September Publications
Grace Paley describes her first encounter with the stories of Isaac Babel; Charles Johnson recalls being moved by Black Boy and a volume about yoga he found on his mother's bookshelf; and Don DeLillo explains that he spent his childhood not reading at all, but playing games—"street games, card games, alley games, rooftop games, fire escape games, punchball, stickball, handball, stoop ball"—in The Book That Changed My Life: Interviews with National Book Award Winners and Finalists. Freelance writer and editor Diane Osen talks to 15 novelists, nonfiction writers, poets and children's authors—including E.L. Doctorow, Alice McDermott, Philip Levine and Katherine Paterson—about formative influences as well as their recent works. (Modern Library, $13.95 paper 320p ISBN 0-679-78351-2)
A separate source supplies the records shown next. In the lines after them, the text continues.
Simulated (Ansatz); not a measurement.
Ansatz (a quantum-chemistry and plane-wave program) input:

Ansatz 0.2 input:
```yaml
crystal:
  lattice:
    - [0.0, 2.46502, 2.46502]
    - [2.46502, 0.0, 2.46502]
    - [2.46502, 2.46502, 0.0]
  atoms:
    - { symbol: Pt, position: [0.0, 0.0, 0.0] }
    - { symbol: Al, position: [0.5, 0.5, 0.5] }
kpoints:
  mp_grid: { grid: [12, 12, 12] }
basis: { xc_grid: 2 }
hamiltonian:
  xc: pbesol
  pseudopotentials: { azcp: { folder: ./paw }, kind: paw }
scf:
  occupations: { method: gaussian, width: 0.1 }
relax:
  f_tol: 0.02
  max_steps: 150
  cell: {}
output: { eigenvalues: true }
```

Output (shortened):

Treachery is the subject of My Silent War: The Autobiography of a Spy, the 1968 memoir of Kim Philby, the double agent who headed the Cambridge Five spy ring that fed British and American WWII and Cold War intelligence to the Soviet Union. Philby became a communist and Soviet agent in the 1930s, then easily joined MI6 and rose to be head of British Counterintelligence before seeking asylum in Moscow in 1963 (where he lived until his death in 1988). Back in print after 12 years, Philby's riveting, psychologically acute tale of spycraft offers a rather unflattering picture of the British secret service, and also addresses why he remained committed to communism even after revelations of Stalin's crimes. (Modern Library, $12.95 paper 240p ISBN 0-375-75983-2)
Fear epidemics have plagued people for centuries, and in the past year Americans have weathered anthrax scares, fears of the end of good economic times and fears of terrorism. In his new book, Markets, Mobs & Mayhem: A Modern Look at the Madness of Crowds, Robert Menschel, senior director of the Goldman Sachs Group, shows that, logically, it's "easy to counter" these fear epidemics, yet these epidemics and crowd behavior are often extremely powerful forces that can cause rational people to think and act irrationally. The author sets out to show readers "how to escape the crowd" and "what happens when you can't." He adroitly and sometimes comically charts Holland's mid-1600s' "tulipmania," Chicken Licken's fright about a falling sky, a 1938 panic outbreak spurred on by a radio dramatization of H.G. Wells's War of the Worlds, the Ku Klux Klan's violent acts and more, offering concrete suggestions for keeping one's head when the masses seem to be losing theirs. His book, which includes a foreword by William Safire, is a timely, intelligent and amusing study of peer pressure's extreme capabilities. Agent, Mort Janklow. (Wiley, $24.95 240p ISBN 0-471-23327-7)
There's a vast amount of intentionally misleading and erroneous information on the Web, says Anne P. Mintz, the director of knowledge management at Forbes Inc. To help readers recognize and deal with this problem, she has gathered 10 contributors to write Web of Deception: Misinformation on the Internet. The authors—who range from database experts to consultants to librarians—examine various pitfalls casual Internet users and professionals should watch out for. The subjects include e-commerce fraud, Web sites that "play doctor," identity theft, charity scams and more. One of the book's most revealing chapters is librarian LaJean Humphries's explanation of how to evaluate a Web site. She suggests considering who wrote the site's content, how often it is updated and if the document is well written. A "webliography" lists sites that offer quality information (among them, www.fraud.org and www.charitablechoices.org). Mintz's wise book will be of great help to parents, educators and every Internet surfer. (CyberAge Books [143 Old Marlton Pike, Medford, N.J. 08055], $24.95 paper 304p ISBN 0-910965-60-9)
Correction: In the Nonfiction Forecasts (Sept. 9), the title of Jonathan Shay's forthcoming Scribner release was misstated. It is Odysseus in America: Combat Trauma and the Trials of Homecoming.